Seema Kennedy MP: Chronic loneliness as bad as smoking 15 cigarettes a day
Conservative MP Seema Kennedy spoke to PoliticsHome about the cross-party commission to tackle loneliness, which was originally started by Jo Cox.
Jo Cox and Seema Kennedy both attended the same Cambridge University college in the early 1990s. But they barely spoke until the early part of 2016 when the Labour MP approached Ms Kennedy in the House of Commons.
Ms Cox asked the Conservative MP if she would be interested in joining a cross-party commission to tackle loneliness.
Ms Kennedy had become aware of the problem – and the associated issues of Alzheimer’s and dementia – through volunteer work before she joined Parliament.
“I was just one day looking at it and reading a report and came across the campaign to end loneliness. This was years ago, back in 2012, 2013. And they’d been going about a year or so and the statistics are just frightening. Chronic loneliness is as bad for your health as smoking 15 cigarettes a day, it can increase your blood pressure, it can increase the incidence of falls, it is a contributing factor to dementia. People who are chronically lonely are more likely to be admitted into residential care, it’s a leading cause of depression which was a cause of suicide. I could see it was a moral problem but I didn’t know what a bad public health problem it was.”
And so, Ms Kennedy immediately agreed to become a part of the commission and she and Ms Cox began working together.
“We started off and we had our first meeting,” Ms Kennedy said. “We were getting on pretty well and we had a plan of action and then she was murdered.”
After Ms Cox was killed by Thomas Mair in the week before the EU referendum, Ms Kennedy was determined to continue with the commission as part of the Labour MP’s legacy.
“We had to carry on. For the first few weeks it was very hard because people had worked with her, and her friends, we were very upset.”
Ms Kennedy realised that she needed to get another Labour MP involved in the project.
“Rachel Reeves had spoken very powerfully when we had all met on the Monday after Jo’s death so I thought ‘I’ll approach Rachel and see what she says’. And so poor Rachel, she was just in the Members’ cloakroom and we had never spoken before and I just went up to her and said ‘you don’t know me but’ and I explained and she sort of said ‘ok yes’ and she was rushing off to vote and I emailed her and a couple of weeks later she was involved.”

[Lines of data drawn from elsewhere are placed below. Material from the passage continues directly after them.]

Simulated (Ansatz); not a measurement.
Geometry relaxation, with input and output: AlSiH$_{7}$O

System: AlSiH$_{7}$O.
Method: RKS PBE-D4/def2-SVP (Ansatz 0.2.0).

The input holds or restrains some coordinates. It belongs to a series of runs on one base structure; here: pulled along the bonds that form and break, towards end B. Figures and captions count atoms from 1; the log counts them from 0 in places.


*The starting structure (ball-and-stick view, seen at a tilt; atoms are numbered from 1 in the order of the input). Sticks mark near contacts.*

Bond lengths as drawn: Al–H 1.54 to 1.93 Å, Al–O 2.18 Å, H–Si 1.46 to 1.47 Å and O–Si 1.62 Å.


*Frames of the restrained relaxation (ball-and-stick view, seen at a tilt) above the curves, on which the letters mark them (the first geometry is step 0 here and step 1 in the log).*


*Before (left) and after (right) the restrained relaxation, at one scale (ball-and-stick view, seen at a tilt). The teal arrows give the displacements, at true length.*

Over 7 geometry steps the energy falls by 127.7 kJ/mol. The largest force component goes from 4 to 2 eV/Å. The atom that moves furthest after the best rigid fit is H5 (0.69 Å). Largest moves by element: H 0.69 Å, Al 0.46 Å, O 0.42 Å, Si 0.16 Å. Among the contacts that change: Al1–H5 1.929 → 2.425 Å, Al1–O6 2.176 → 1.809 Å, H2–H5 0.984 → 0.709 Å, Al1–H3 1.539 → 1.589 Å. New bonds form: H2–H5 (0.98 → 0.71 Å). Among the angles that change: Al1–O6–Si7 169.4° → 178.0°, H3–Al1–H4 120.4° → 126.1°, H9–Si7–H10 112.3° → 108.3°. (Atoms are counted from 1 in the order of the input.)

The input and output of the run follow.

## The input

By summer recess, Ms Reeves was co-chairwoman of the project, renamed the Jo Cox Commission on Loneliness. They are working with the Jo Cox Foundation, an umbrella organisation which is continuing work which Ms Cox campaigned on, such as refugees, hope not hate, loneliness and Syria.
Ms Reeves and Ms Kennedy are the facilitators of the commission but it will be the organisations themselves which work together.
The organisations involved – Age UK, Alzheimer's, the Campaign to end Loneliness, to name a few – will be given a six-week spotlight to highlight the research they’ve done. At the end of 2017 the commission will publish its manifesto.
The commission will launch on 31 January, notably after Christmas when there is a huge amount of publicity regarding loneliness. Kennedy says people can forget about loneliness outside of December.
“Obviously Christmas is a real focal point for people and we have the great campaign last year and then Age UK again have launched a campaign in the last few days. No one should have no one for Christmas but you’ve got to remember that after Christmas people are still lonely but there’s less attention on them.”
Ms Kennedy believes the commission will highlight the importance of networks being built up to address loneliness.
“A lot of what we’re thinking about is how do you build up resilience and networks while you're younger and get through transition points younger in your life so that when you are of old age, you might not be working, you might be widowed, you might be a carer and you might have built in that resilience and network to stop yourself being as lonely in older age.”
“A lot of the things that take place at the moment are at a local level, so encouraging people in midlife or older age who are about to retire to take up volunteering positions, so they are going out and befriending an older person but also they are stopping themselves being lonely.
“Also this Men in Sheds programme, you’re not saying ‘oh come because you’re lonely’; you’re saying ‘come to have a chat and talk about woodwork and things like that’. There’s loads of practical examples, lunch clubs, but it’s not just that local action, it’s also how we plan our towns and cities, how we look at health services, how we plan our education. But looking at it across the life course, that’s what we hope will be a bit more unique compared to other campaigns.”
Ms Kennedy concludes by saying although continuing without Ms Cox is “really, really painful”, she is really glad she was able to work with her.
“It’s changed how I view my life and changed how I view my colleagues because there is more in common, most of the 650 of us just want to get stuff done because we love the places we represent and that cross-party working happens a lot in parliament and doesn’t get reported. The more in common theme is what we should all be holding onto.”